Article by Eswar Nagireddy, Senior Product Manager Data Science, Machine Learning and Advanced Analytics at Exasol
For a long time, data science and machine learning (ML) - although pioneering technologies – have been viewed as ‘blackboxes’. The reach of data has often been contained in the hands of a few data scientists, who had the skills and understanding to organise, crunch and interpret it for their organisation. This was largely out of necessity, as tools didn’t widely exist to make data shareable and consumable for non-data analysts. Now, the likes of Automated Machine Learning (AutoML) are making data easily interpretable to many.
Explaining AutoML
AutoML frameworks are ready-made solutions that are no-code or low-code in nature, taking away the complexity involved in building and training machine learning (ML) models.

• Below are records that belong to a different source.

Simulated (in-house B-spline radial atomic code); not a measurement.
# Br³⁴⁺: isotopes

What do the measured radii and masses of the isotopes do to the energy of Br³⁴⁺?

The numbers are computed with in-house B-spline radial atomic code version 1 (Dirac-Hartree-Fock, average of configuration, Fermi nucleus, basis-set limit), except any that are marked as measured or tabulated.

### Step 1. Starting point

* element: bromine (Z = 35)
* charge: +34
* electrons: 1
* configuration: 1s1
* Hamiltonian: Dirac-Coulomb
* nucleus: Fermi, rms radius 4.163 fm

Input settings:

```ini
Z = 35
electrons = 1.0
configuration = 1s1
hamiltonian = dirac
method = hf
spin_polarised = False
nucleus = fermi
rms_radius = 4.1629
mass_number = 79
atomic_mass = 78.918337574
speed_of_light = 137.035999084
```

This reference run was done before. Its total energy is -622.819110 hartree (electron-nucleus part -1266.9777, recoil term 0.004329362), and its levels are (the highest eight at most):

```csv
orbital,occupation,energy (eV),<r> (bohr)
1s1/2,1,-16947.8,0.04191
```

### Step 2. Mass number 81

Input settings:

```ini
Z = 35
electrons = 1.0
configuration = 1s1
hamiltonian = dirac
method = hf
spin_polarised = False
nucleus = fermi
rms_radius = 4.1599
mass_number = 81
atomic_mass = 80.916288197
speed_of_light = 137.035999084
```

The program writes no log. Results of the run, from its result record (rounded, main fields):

Training ML models requires various time-consuming steps from data preparation, through to exploratory data analytics, experimentation, model selection, and more. Moreover, there’s then further infrastructure that typically needs to be developed depending on what an organisation already has in use. And that’s not all, there’s also various business KPIs to measure each ML model against and the model performance metrics needs to be monitored throughout the life cycle. Handling and executing on all of these steps requires a high level of technical experience and knowledge, and takes a lot of time.
AutoML takes the majority of this hassle away from non-technical users with very little need for human intervention. It democratises data and data processes to enable non-data analysts/scientists to leverage ML without comprehending the exact logic behind the technology.
Users can quickly realise the value of applied ML to data with full transparency into various experiments and outcomes and the best model/parameters for a given business case. Most commonly employees use AutoML to automate their most repetitive and time-consuming tasks and to add value to their role with data-driven decision making.
AutoML in practice
The use case: Let’s imagine a customer services team that handles customer complaints and feedbacks about their products. The team need to direct these complaints to different teams in the company to address the issues and want to keep high customer satisfaction.
The challenge: This team is working part-time and review and redirect these complaints manually to respective departments – managing the associated conversations with this too. Product lines are growing as well and it’s getting increasingly difficult to serve customers within a reasonable timeframe. Added to this, customer’s incoming requests are from multiple channels such as company portals, emails, phone calls, tweets, etc., and not every message from them is a complaint.
A potential solution: Speed up the process of reading inbound customer messages and directing them with automated processes. The image below depicts the optimised solution on the right.
Now we have the basics of the solution, we can ask questions to find the desired level of automation for the process.
- Can we get all the messages into a single database?
- How do we determine which department receives a complaint?
- How do we trust the results of this automation?
- If we scale the business to serve millions of customers what complications might there be?
- Do we have enough data to apply machine learning?
It’s best to start small and split complex decision making processes into tiny chunks to analyse and address each part of the puzzle efficiently. For the above use case, the whole problem can be broken into the following stages:
- Data collection strategy
- Data storage and associated technology
- How can we automate the above step?
- What is the scope of automation and is ML required?
- How can ML help us and what kind of ML problem is it?
- How do we model the data and show the value to businesses?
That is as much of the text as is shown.